1 Introduction

In this document, we will introduce the algorithms underlying the coop package [1], and offer some benchmarks. In order to recreate the benchmarks here, one needs a compiler that supports OpenMP [2] and a high-performance BLAS library [3]. See the other coop package vignette Introducing coop: Fast Covariance, Correlation, and Cosine Operations [4] for details.

We do not bother to go into details for the covariance and correlation algorithms, because they are obvious and uninteresting.

1.1 A Note on Sparse Operations

Of the three operations, only cosine similarity currently has a sparse implementation. The short reason why is that the other two operations require centering and/or scaling.

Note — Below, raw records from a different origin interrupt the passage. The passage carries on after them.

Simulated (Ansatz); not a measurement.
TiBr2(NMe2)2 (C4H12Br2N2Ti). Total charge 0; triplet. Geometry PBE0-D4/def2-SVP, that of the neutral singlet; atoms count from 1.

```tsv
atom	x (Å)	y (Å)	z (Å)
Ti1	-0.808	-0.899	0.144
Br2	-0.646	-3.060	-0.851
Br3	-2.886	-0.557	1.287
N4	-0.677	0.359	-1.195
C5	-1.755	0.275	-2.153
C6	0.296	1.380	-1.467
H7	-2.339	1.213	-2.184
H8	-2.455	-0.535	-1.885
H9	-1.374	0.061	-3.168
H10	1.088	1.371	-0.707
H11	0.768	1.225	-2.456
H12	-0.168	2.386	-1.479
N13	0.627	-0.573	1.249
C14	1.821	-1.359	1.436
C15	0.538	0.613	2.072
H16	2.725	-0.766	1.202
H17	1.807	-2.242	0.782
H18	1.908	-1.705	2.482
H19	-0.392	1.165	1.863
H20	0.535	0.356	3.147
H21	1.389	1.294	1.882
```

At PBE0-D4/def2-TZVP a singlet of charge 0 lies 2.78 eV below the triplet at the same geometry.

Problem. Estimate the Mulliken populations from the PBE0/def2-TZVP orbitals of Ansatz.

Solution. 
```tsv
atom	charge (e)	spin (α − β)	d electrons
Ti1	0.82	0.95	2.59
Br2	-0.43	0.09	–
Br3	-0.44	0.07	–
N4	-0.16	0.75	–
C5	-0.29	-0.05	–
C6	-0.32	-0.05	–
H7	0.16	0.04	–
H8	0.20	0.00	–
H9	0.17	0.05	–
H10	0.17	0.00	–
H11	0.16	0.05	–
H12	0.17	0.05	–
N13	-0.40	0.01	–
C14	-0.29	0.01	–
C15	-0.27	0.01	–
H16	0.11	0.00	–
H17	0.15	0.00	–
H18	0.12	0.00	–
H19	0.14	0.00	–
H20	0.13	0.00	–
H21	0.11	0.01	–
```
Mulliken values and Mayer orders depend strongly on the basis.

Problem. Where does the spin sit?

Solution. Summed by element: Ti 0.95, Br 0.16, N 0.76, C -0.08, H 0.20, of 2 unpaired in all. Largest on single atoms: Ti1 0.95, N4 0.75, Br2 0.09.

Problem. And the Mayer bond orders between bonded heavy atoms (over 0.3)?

To better understand the problem, consider the \(5\times 20\) matrix whose first row is a row of ones, and all other rows consist entirely of zeros:

x <- matrix(0, 20, 5)
x[1, ] <- 1

The original matrix is, obviously, 95% sparse:

coop::sparsity(x)
## [1] 0.95

But if we center, the data, it becomes 100% dense:

coop::sparsity(scale(x, T, F))
## [1] 0

2 The Algorithms with Notes on Implementation

For dense implementations, the performance should scale well, and the non-BLAS components will use multiple threads (if your compiler supports OpenMP) when the matrix has more than 1000 columns. Additionally, we try to use vector operations (using OpenMP’s simd construct) for additional performance; but you need a compiler that supports a relatively modern OpenMP standard for this.

2.1 Dense Matrix Input

Given an \(m\times n\) matrix \(A\) (input) and an \(n\times n\) matrix \(C\) (preallocated output):

  1. Compute the upper triangle of the crossproduct C = t(A) %*% X using a symmetric rank-k update (the _syrk BLAS function).
  2. Iterate over the upper triangle of \(C\):
    1. Divide its off-diagonal values by the square root of the product of its \(i\)’th and \(j\)’th diagonal entries.
    2. Replace its diagonal values with 1.
  3. Copy the upper triangle of \(C\) onto its lower triangle.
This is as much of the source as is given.